Published March 12, 2021
The best — if not the only — way to establish racial equality in the United States is to provide financial reparations to all descendants of slavery, according to two experts on racism.
William A. Darity Jr., and A. Kirsten Mullen spoke about the 150-plus-year history of financial inequity in America during a virtual presentation on March 11.
The presentation, “From Here to Equality: Reparations for Black Americans in the 21st Century,” was sponsored by the UB Center for Diversity Innovation in the College of Arts and Sciences. It was co-sponsored by the Baldy Center for Law & Social Policy in the School of Law and the Office of Inclusive Excellence.
Darity is the Samuel DuBois Cook Professor of Public Policy, African and African American Studies, and Economics and director of the Samuel DuBois Cook Center on Social Equity at Duke University.
His research focuses on inequality by race, class and ethnicity; stratification economics; schooling and the racial achievement gap; North-South theories of trade and development; skin shade and labor market outcomes; the economics of reparations; the Atlantic slave trade and the Industrial Revolution; the history of economics; and the social psychological effects of exposure to unemployment. He has published or edited 13 books and published more than 300 articles in professional outlets.
Mullen is a folklorist and founder of Artefactual, an arts-consulting practice, and Carolina Circuit Writers, a literary consortium that brings expressive writers of color to the Carolinas. She was a member of the Freelon Adjaye Bond concept- development team that was awarded the Smithsonian Institution’s commission to design the National Museum of African American History and Culture.
As a faculty member with the Community Folklife Documentation Institute, she trained students to research and document the state’s African American music heritage. Her writing in museum catalogs, journals and in commercial media includes “Black Culture and History Matter,” which examines the politics of funding black cultural institutions.
The presentation, which took its name from Darity and Mullen’s highly praised 2020 book, outlined opportunities the country missed to get African Americans on equal footing with whites at various points since the 1800s.
In the course of their research, they found links between financial losses and various historical wrongs due to racial inequality. They assessed the literal and figurative costs of justice denied to Black people in the 155 years since the end of the Civil War.
Specifically, the authors identified three points in history when Black people were held back financially: during slavery and Reconstruction, during the Jim Crow period and during and since the civil rights movement.
Mullen noted that the perception that all freed slaves were provided with “40 acres and a mule” is a misconception that has persisted for more than a century. The homesteading acts ensured that whites received a disproportionate amount of money, and doomed Black people to decades of reduced access to wealth.
She contended that forms of slavery endured long after the U.S. economy could have existed without slave labor.

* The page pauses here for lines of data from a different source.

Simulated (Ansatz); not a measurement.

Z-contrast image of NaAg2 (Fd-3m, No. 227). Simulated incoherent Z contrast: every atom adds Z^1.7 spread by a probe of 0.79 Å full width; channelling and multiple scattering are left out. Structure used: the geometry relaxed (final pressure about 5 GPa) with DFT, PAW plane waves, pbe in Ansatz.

The Jim Crow era, she said, led to 100-plus years of socially accepted racial segregation that was akin to South Africa’s apartheid.
And in the years since the civil rights movement, Black people have been subjected to a vastly disproportionate incidence of mass incarceration, housing discrimination, unequal education, police brutality, employment discrimination, and huge gaps in wealth and opportunity.
Darity pointed out that wealth is equated with a family’s well-being, and that a person’s financial agency leads to greater opportunity — for homeownership and building savings, for example. Currently, he said, Black people represent 13% of the population but hold only 2% of the nation’s wealth.
Darity and Mullen ended their presentation with a synopsis of their detailed plan for providing substantial financial compensation to all eligible descendants of documented slaves.
Vanessa M. Holden, Distinguished Visiting Scholar in the Center for Diversity Innovation, oversaw a brief question-and-answer session following the presentation.